Consider the matrix which for some $$\alpha,\beta \in \mathbb R$$ is given as $$A:=\begin{pmatrix} \alpha & \beta \\ \beta & -\alpha \end{pmatrix}.$$

This matrix is self-adjoint and correspondingly has real eigenvalues $$\pm \sqrt{\alpha^2+\beta^2}.$$

The eigenvectors are then given by

$$\left(\frac{\alpha \pm\sqrt{\alpha^2+\beta^2}}{\beta}, 1\right).$$

However, they are not orthonormal. Is there an easy way to get orthonormal eigenvectors?

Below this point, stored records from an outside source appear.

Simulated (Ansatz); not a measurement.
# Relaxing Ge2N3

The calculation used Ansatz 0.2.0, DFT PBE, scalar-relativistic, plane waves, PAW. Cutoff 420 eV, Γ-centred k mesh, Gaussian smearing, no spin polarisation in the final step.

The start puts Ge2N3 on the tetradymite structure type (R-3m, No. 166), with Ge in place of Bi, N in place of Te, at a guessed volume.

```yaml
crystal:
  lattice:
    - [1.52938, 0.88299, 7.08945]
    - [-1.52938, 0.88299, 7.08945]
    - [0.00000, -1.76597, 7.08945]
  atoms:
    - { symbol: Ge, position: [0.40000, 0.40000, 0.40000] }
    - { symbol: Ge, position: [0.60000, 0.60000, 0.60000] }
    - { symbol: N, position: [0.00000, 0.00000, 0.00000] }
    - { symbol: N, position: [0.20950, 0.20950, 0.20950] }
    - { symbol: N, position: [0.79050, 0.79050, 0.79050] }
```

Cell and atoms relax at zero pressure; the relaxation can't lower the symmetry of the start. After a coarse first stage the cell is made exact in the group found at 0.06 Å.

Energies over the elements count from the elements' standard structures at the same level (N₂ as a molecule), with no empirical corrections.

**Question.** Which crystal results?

• Gram-Schmidt would work. Commented Apr 12, 2021 at 17:10

The eigenvalues will be distinct if and only if $$\alpha,\beta$$ are not both equal to zero. When $$A$$ has distinct eigenvalues, the eigenvectors will automatically be orthogonal which means that it is sufficient to normalize the eigenvectors. We note that $$v = (\alpha \pm \sqrt{\alpha^2 + \beta^2}, \beta) \implies\\ \|v\| = (\alpha \pm \sqrt{\alpha^2 + \beta^2})^2 + \beta^2 = 2(\alpha^2 + \beta^2) \pm 2\alpha \sqrt{\alpha^2 + \beta^2}.$$ When $$\beta \neq 0$$, these we have $$\|v\| \neq 0$$. So, the normalized eigenvectors will be given by $$\frac v{\|v\|} = \left(\frac{\alpha \pm \sqrt{\alpha^2 + \beta^2}}{2(\alpha^2 + \beta^2) \pm 2\alpha \sqrt{\alpha^2 + \beta^2}}, \frac{\beta}{2(\alpha^2 + \beta^2) \pm 2\alpha \sqrt{\alpha^2 + \beta^2}} \right).$$ In the case that $$\beta = 0$$, the matrix is diagonal, which means that $$(1,0),(0,1)$$ is an orthonormal set of eigenvector.